The corporate climate crisis has entered its passive-aggressive phase. For more than a decade, the global business elite mastered the performative art of Greenwashing—a loud, boastful campaign of misinformation designed to solicit public praise and investor capital while fundamentally changing nothing. Glossy sustainability reports and carbon-neutral logos served as a decorative veil over business-as-usual extraction and consumption.
But as 2026 unfolds, a more insidious strategy has taken hold in the boardrooms of London, New York, and Houston. Faced with regulators who finally dared to read the fine print and activists armed with increasingly successful lawsuits, corporations have discovered a more efficient deception: silence.
This is the age of Greenhushing—the calculated evolution of corporate environmental strategy, where the lie of loud rhetoric is replaced by the profitable lie of strategic omission.1 Transparency, once hailed as the bedrock of the global energy transition, is now regarded by General Counsels as an unacceptable legal liability.
The hypocrisy is visible. Companies that spent a decade demanding accolades for their Environmental, Social, and Governance (ESG) commitments are fleeing the stage the moment regulators ask for audited receipts. High-severity greenwashing cases—defined by deliberate deception causing serious harm or penalties—surged globally by over 30% in 2024. In the EU alone, high-severity cases rose 27%, while the United States saw a 114% increase.1 The legal landscape has become a minefield of Directors and Officers liability claims, leading corporate leadership to conclude that silence is the safest route to preserving shareholder value.1
Nearly a quarter of firms surveyed in recent 2025 reports actively choose not to publicise their science-based emissions targets, insulating their operations from public judgment.1 For many, the primary motive was never climate action but reputational immunity. The effort to avoid the “gotcha phenomenon” of activist and media scrutiny now outweighs any supposed benefit of communicating real progress.1
By going radio silent, a company eliminates liability risk, prioritising short-term legal safety over the systemic necessity of transparent climate reporting. But this silence is not a vacuum; it is a shield behind which a massive moral retreat is taking place.
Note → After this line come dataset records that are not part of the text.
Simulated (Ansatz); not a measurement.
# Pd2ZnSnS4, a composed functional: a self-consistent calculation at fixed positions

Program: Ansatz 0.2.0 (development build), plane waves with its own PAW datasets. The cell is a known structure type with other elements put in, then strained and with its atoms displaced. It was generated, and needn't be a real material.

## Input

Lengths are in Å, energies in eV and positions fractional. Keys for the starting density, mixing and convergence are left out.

The Geopolitical Chill: Security Over Stewardship
The retreat from climate ambition cannot be understood without acknowledging the structural rewiring of the global order that began in 2024 and intensified throughout 2025. We have entered a “new normal” characterised by continuous uncertainty, geoeconomic confrontation, and the fracturing of globalisation into competing trade blocs.3
Geoeconomic confrontation topped the Global Risks Perception Survey for 2025–2026, rising eight positions as nations prioritised energy security and manufacturing resilience over the collaborative frameworks required to solve a global commons problem like climate change.5
In 2025 alone, tariff escalations between major economies reshuffled over $400 billion in trade flows, and disruptions in the Red Sea and Panama Canal drove container shipping costs up by 40%.4 For the multinational corporation, the priority has shifted from saving the world to saving the supply chain. The linear model of “produce anywhere, deliver everywhere” has fractured into regional systems where the energy transition is increasingly viewed as a source of geopolitical vulnerability.4
| Geopolitical Driver (2025–2026) | Corporate Strategic Response | Impact on Climate Accountability |
| Geoeconomic Confrontation | Localisation of supply chains and reshoring of manufacturing.4 | Domestic security prioritised over global carbon protocols. |
| Regulatory Whiplash (US) | Scaling back of ESG disclosures in response to federal rollbacks.1 | Semantic scrubbing of “ESG” terminology to avoid political backlash. |
| Energy Security Anxiety | Increased investment in “advantaged” fossil fuel assets (LNG/Gas).7 | Decarbonisation goals delayed in favour of supply reliability. |
| Inflationary Pressures | Shift from growth-oriented sustainability to “earnings protection.”3 | Sustainability budgets cut to fund AI adoption and automation.9 |
The return of a deregulatory posture in Washington under the second Trump administration has provided the ultimate political cover. Almost immediately after taking office in early 2025, the administration began a massive rollback of domestic climate regulations and withdrew United States support for global initiatives including the Paris Agreement and the Sustainable Development Goals.1
This “federal pullback” created a vacuum of accountability that many corporations were eager to fill with silence. While blue states like California and New York attempted to advance their own climate reporting mandates—such as SB 253 and SB 261—these were met with immediate legal challenges and preliminary injunctions from the U.S. Chamber of Commerce.10
This “regulatory whiplash” has left boards of directors in paralysis, caught between the stringent requirements of the EU’s Corporate Sustainability Reporting Directive (CSRD) and the aggressive anti-ESG sentiment of the American heartland.2
The Extraction Sector: The Great Hydrocarbon Relapse
The fossil fuel industry provides the most jarring examples of the Greenhush. For the major oil companies, climate pledges were never a philosophical commitment but merely economic hedges, conditional upon the absence of immediate, easier profit. The moment high oil and gas prices delivered strong financial results—driven in part by the global instability following the invasion of Ukraine—the planetary clock was quietly reset.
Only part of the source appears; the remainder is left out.